History was set to be made today as NASA and SpaceX geared up to launch Americans into space from American soil and on American equipment for the first time in nearly a decade.
The launch has been called off for the day, less than 20 minutes before scheduled liftoff from the Kennedy Space Center in Florida, due to inclement weather. It has been rescheduled for Saturday, May 30, at 3:22 p.m.
ABC’s Mark Remillard reports for ABC News Radio:
If all goes well on Saturday, the SpaceX Demo-2 launch will send NASA astronauts Robert Behnken and Douglas Hurley to the International Space Station on a Crew Dragon spacecraft propelled by a Falcon 9 rocket.
The launch is historic in part because it ends a nearly 10-yearlong U.S. dependency on Russia for seats to space. It also marks the first time Elon Musk's private space firm, SpaceX, is launching astronauts.
Here is the latest on the milestone launch for the U.S. space program Wednesday. All times Eastern.
6:00 p.m.: Jim Bridenstine says there was 'too much electricity in the atmosphere'
The NASA administrator gave brief remarks Wednesday evening after the astronauts had dismounted the spaceship.
"I know there’s a lot of disappointment today, the weather got us,” Jim Bridenstine said. Still, he called it "a great day" for NASA and SpaceX, lauding how the teams "worked together in a really impressive way."
Bridenstine said ultimately, there was "too much electricity in the atmosphere."
"There wasn’t really a lightning storm or anything like that, but there was a concern that if we did launch it could trigger lightning," he said. "In the end the right decision was made."
He called Wednesday's called-off launch a "milestone" in its own right, saying they learned a lot from a full "wet dress rehearsal."

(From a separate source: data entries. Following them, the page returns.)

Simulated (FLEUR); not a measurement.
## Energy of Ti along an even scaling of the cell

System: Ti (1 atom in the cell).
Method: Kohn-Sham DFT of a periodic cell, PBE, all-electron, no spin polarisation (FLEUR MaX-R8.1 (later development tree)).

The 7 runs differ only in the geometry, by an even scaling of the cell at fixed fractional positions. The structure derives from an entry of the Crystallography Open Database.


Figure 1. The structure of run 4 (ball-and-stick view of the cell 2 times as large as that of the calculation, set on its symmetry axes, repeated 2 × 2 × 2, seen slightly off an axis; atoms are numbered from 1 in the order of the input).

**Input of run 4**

Bridenstine said he is proud of the teams and that on "Saturday afternoon, we are going to do it again."
"Here’s what we know, we are going to launch American astronauts on American rockets from American soil," he said. "We’re very close."
5:28 p.m.: Trump says he will be back for the launch on Saturday
President Donald Trump tweeted his thanks to NASA and SpaceX for their "hard work and leadership."
The president, who had flown down for the scrubbed launch today, added that he will be back on Saturday for the rescheduled launch.
5:00 p.m.: Jim Bridenstine to provide remarks on today’s scrubbed launch at 5:20 p.m.
The NASA administrator announced on Twitter that they will hold a briefing at around 5:20 p.m., after Behnken and Hurley have exited the Crew Dragon.
4:17 p.m.: Launch scrubbed for the day due to weather
With approximately 20 minutes until liftoff, the launch has been called off for the day due to inclement weather.
There were three weather constraints that prevented liftoff today, including natural lightning, NASA officials said in a broadcast. Unfortunately, they expected all the inclement weather conditions to clear up just 10 minutes after the scheduled launch time today.
While it has been called off for today, the historic launch has been rescheduled for 3:22 p.m. ET on Saturday, May 30.
As of Wednesday morning, the launch mission's executive forecast for Saturday predicted a 40% probability of violating weather constraints. If weather also impedes Saturday's launch, the astronauts and team will try again on Sunday.
3:54 p.m.: Launch escape system is armed, ready for propellant loading
The launch escape system is armed and it’s a “go” for loading the fuel, it was announced on NASA’s broadcast.
With liftoff less than an hour away, currently, all systems are a “go” except for the weather.
3:35: Weather at Kennedy Space Center remains an issue
Less than an hour before launch, it remains unclear if the weather will clear up enough for the launch to go through today.
At just past 3:30 p.m. ET, NASA said the range for weather was still “red,” meaning they can’t launch under these conditions.
NASA is currently launching balloons to check conditions.
A “Go, No Go,” count is expected at 3:48 p.m. ET.
In the morning, the launch mission's executive forecast predicted a 50% probability of violating weather constraints.